There were bruises on Emily's body, and scrapes and bruises on her head. Emily's caregivers, a Tucson couple, were charged with felony child abuse.

It sounds like any one of the horrific cases that made headlines in 2002. At the time, crisis was in the air: Thirty-six children died that year because of maltreatment — a new state record. Caseworkers at Child Protective Services were overworked and underpaid, to the point that they simply couldn't do the work necessary to keep kids safe. The Arizona Republic spent months chronicling the sad stories and calling for systemic change.

Joe Forkan
Representative Laura Knaperek gives Janet Napolitano an "F" — the increased number of kids in foster care, she says, is not acceptable.
Emily Piraino
Representative Laura Knaperek gives Janet Napolitano an "F" — the increased number of kids in foster care, she says, is not acceptable.
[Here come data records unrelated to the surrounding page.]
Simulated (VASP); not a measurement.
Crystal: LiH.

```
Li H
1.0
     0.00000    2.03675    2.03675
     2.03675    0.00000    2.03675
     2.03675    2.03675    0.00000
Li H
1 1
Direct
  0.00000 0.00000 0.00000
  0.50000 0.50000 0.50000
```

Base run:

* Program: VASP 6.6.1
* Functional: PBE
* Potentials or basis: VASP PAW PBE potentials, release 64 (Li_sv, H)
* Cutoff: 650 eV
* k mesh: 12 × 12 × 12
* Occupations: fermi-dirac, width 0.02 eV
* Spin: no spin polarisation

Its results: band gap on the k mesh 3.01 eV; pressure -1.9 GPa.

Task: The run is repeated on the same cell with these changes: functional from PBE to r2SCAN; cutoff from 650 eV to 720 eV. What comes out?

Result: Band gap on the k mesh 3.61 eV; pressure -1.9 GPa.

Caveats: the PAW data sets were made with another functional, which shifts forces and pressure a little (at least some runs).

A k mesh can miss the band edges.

Janet Napolitano, elected governor that fall, made the newspaper's mission her own. Fixing CPS, she announced, would be one of her top priorities. Children needed to be protected.

The new governor wasn't messing around. Under her tenure, CPS has seen big changes: more money, more training for caseworkers, more new programs to reach at-risk families.

You'd think that kids now must be a lot safer than they were in 2002.

But Emily Mays didn't die in 2002.

She died three years into Napolitano's tenure, in the summer of 2005 — after the reforms, after massive budget increases, after Napolitano's vow that kids need to be kept safe above all else.

And Emily's wasn't an isolated case. You don't read about it in the papers, but the latest statistics show even more children in Arizona dying from maltreatment than before Napolitano took office.

In 2004, it was 40 kids — and CPS had prior involvement with 18 of them. Eight of the cases were actually open at the time of the child's death.

Part of the problem is that real reform takes time. It's not fair to expect progress overnight.

But it's also true that, for all her good intentions and the excellent work done by her commission, some critics believe Napolitano made a serious misstep early in her tenure.

By equating child safety with removing children from their parents, Napolitano triggered a huge increase in removals — removals that came before the agency had the infrastructure in place to handle them.

There were only about 6,200 children in foster care when she took office; by June 2006, there were a staggering 10,166.

And though Napolitano fought for a $35 million raise for the agency in the fall of 2003, the Legislature didn't agree until that December. And that was for $17 million, less than half of what she requested.

Naturally, it took months after that to hire additional workers — and months after that to train them. (And by the time they were trained, enough workers had quit that the agency was still running on empty.)

And so the influx of foster kids meant even more work for a staff that was already grossly overburdened. And it meant more kids living with strangers, or, worse, left for months on end in group homes and shelters.

One of the kids in foster care was Emily Mays. Her foster parents now face felony child abuse charges in Pima County.

Napolitano vowed that children needed to be taken from their homes to keep them safe. But as Mays' short life illustrates all too well, it's never that easy.


On Napolitano's fourth day as governor, she spoke at a child abuse conference in Mesa. There, she told CPS workers that they no longer needed to make "reasonable efforts" to keep a family together — if a child's safety was at risk, they needed to get the kid out of there.

It sounds uncontroversial; what's more important, after all, than keeping a child safe? But to anyone familiar with debates over CPS policy, or the Republic's coverage of maltreatment deaths, the language was loaded.

CPS workers had long been instructed to make "reasonable efforts" to keep families together. But the Republic griped that the policy left workers with competing mandates: family togetherness, or safety? Napolitano's words in Mesa, and the changes that were subsequently codified in the agency's mission statement, were a public directive to err on the side of safety.

No one disputes that many kids, unfortunately, need to be taken from their homes, and taken quickly. But to some critics, Napolitano's message was this: Don't worry about making a rush to judgment. Better to overreact.

By the time of her first State of the State speech, Napolitano had already created an advisory commission to recommend major changes for the agency.

In the four years since, many of the commission's recommendations have become law. Salaries for caseworkers have increased dramatically; so has training. Funding for the Division of Children, Youth, and Families, which includes CPS, is way up: Even with a resistant Legislature, Napolitano was able to increase the agency's budget significantly from 2004 to 2006.

But for better or worse, her January 2003 decree — more than the subsequent common-sense reforms — has defined CPS during her tenure.

CPS statistics are released on a semi-annual basis that doesn't correspond with the calendar or political changes. But the first full year of data under Napolitano shows a record number of kids being removed from their homes: It's actually a 32 percent increase from the last full year of data under Napolitano's predecessor, Jane Hull.